The survivors of the first shipwreck, which happened yesterday, said some 650 people were aboard their boat when it left chaos-wracked Libya.
But they "spoke of 100 missing people who were stuck in the hull," a spokesman for the International Organization of Migration in Italy, Flavio Di Giacomo, told AFP. Italian authorities had initially given a toll of five confirmed dead.
While the Italian navy was able to rescue some 560 people from the water yesterday, the shipwreck may be one of the worst tragedies in the Mediterranean in recent months.
Several rescuers from the Italian navy jumped into the water in an effort to help, some grabbing people by the hair in order to pull them to safety.
Separately, the EU's naval force announced that up to 30 migrants were believed to have died after another ship flipped over today, drawing rescuers to the scene who threw life jackets and floats to those in the water.
The single deadliest migrant boat sinking remains one from April 2015 when some 700 people died.
Amid the catastrophes at sea, police in Greece were finishing the evacuation of the squalid Idomeni refugee camp on the border with Macedonia that had become a symbol of human suffering and chaos as Europe struggles with its worst migrant crisis since World War II.

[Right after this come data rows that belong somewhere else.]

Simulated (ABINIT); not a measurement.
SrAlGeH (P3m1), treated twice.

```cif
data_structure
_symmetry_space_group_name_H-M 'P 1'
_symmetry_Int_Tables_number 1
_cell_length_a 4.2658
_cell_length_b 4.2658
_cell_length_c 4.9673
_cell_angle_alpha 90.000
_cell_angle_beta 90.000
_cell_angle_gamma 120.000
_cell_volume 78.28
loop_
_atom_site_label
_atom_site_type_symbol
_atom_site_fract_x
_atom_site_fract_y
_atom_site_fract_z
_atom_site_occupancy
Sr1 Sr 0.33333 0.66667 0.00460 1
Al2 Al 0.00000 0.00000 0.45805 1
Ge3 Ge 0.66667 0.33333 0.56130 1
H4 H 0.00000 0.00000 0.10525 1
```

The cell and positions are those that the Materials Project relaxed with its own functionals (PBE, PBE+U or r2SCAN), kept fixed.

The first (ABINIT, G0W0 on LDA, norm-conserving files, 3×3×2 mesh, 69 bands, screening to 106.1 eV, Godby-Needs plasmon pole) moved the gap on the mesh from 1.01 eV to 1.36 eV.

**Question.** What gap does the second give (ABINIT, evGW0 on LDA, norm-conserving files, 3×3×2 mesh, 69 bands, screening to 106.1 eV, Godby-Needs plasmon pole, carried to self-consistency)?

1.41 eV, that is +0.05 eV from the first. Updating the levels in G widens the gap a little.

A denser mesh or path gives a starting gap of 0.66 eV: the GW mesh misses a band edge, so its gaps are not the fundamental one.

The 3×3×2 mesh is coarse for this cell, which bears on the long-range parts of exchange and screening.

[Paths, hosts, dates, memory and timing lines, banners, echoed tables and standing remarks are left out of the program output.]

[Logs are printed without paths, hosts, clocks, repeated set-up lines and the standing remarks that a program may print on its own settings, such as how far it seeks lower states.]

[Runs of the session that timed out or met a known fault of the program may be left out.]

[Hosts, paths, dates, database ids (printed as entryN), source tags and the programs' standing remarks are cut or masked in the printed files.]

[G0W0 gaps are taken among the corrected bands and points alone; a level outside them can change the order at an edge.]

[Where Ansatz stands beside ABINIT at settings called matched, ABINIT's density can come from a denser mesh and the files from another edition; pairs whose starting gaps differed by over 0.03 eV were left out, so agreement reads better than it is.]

In the space of three days, police transferred about 4,000 migrants by bus from Idomeni to newly created camps in the industrial outskirts of Greece's second city Thessaloniki.
The muddy, overcrowded Idomeni camp exploded in size after Balkan states began closing their borders in February to stem the human tide seeking new lives in northern Europe.
As the footage of yesterday's capsise went around the world, photographs posted on social media showed migrants from Thursday's shipwreck waving their arms for help as they balance perilously on the deck of the boat, already underwater but still clearly visible.